Apple iPhone 8 Plus Review
1. Introduction and Design
Three years ago, Apple changed the face of its smartphone lineup not just with a new, larger size for the iPhone, but by introducing a second extra-large option for users who craved bigger screens still: the iPhone Plus. And for a while, that's basically what you were buying when you picked up an iPhone Plus: a regular iPhone but with a bigger screen.
But even from the start, there were hints that Apple wanted to differentiate its smartphone models based on more than just device size, and we were already seeing feature disparity between the two iPhones, as the Plus picked up optical stabilization for its camera. While seemingly minor, the idea of the Plus model as the home for advanced camera tech took root, and when the iPhone 7 Plus picked up dual rear cameras last year, it was clear that from here on out we'd be shopping for iPhones based not just on what size we preferred, but what we wanted to be able to do with the phone.
This year that decision is complicated further by the introduction of a third, wildly new iPhone model: the iPhone X. While it does represent another bigger-screen-yet option, it's far more than just that, experimenting with a controversial new design and advanced tech like Face ID.

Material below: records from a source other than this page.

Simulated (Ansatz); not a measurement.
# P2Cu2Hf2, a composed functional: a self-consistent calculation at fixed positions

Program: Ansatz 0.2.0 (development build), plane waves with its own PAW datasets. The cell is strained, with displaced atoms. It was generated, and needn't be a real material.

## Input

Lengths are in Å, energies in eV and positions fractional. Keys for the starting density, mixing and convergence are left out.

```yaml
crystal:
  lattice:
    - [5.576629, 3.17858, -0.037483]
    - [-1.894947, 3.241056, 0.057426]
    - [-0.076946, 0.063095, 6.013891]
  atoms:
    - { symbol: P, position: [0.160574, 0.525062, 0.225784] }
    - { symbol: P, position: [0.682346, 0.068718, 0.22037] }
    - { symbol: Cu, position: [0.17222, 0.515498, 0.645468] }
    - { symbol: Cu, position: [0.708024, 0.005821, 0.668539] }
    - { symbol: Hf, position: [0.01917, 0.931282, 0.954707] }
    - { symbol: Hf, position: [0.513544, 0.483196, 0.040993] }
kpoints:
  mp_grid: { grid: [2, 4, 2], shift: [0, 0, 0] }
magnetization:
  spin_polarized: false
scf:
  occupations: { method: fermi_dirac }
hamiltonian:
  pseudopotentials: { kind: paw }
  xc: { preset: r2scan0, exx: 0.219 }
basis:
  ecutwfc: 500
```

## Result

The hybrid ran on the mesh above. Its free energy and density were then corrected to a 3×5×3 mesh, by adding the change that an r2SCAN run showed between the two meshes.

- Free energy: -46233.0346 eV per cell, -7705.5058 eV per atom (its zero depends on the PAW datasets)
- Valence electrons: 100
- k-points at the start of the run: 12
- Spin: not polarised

iPhone X (as they once did to the iPhone Plus) as Apple's highest-end option, where does that leave the iPhone 8 Plus? It's still bigger than the iPhone 8, more expensive, and features an upgraded camera. And unlike the iPhone X, it has the benefit of being available right now, rather than forcing shoppers to wait another month.
So who should be buying an iPhone Plus this year? Well, let's take a look at what you can expect from the phone's hardware, and Apple's latest software, as we start breaking things down and answering that question.
In the box:
- iPhone 8 Plus
- Lightning EarPods
- Analog headphone adapter
- USB to Lightning cable
- SIM tool
- Welcome card
- Advisory card
Heavier and ever so slightly larger than last year, the real big deal is the new glass back
For a year where we're skipping the iPhone's “S” iteration and moving right to another full number, you might think that Apple's hardware was in for a major makeover. But as is maybe only befitting for a lineup that's as interesting and challenging as this year's, that's only partially true.
At least compared to the iPhone 7 Plus, the 8 Plus is not introducing a bold new design. In terms of looks and layout, this new iPhone Plus doesn't stray very far from the pattern established last year. What changes we see in shape in size are extremely minor, and the iPhone 8 Plus's external dimensions, though admittedly larger than last year, are only bigger to the tune of a few fractions of a single millimeter. Slightly more pronounced expansion occurs when we look at the weight of these phones, with the iPhone 8 Plus expanding from 188 to 202 grams. Still, even that growth isn't more than the mass of a few coins, and this year's iPhone Plus doesn't really feel larger or heavier in any way you're likely to subjectively notice.
Apple's gone back and forth over just what degree of options it gives its users, and while some years can be very one-size-fits-all, others run the risk of overwhelming shoppers with choices. Perhaps the company was afraid it was leaning a little too far in the latter direction, after the iPhone 7 Plus was available in your choice of five colors. With the 8 Plus, Apple's reining things back in, and culling that selection down to just space gray (ie, black), silver, and gold. And considering the scratched-up mess many of those Jet Black iPhones turned into, perhaps we're better off without the option.
Waterproofing is back, just like we got on the iPhone 7 Plus, and we're glad to see that even with the new materials this time around, protecting the hardware against accidental water damage is still a priority.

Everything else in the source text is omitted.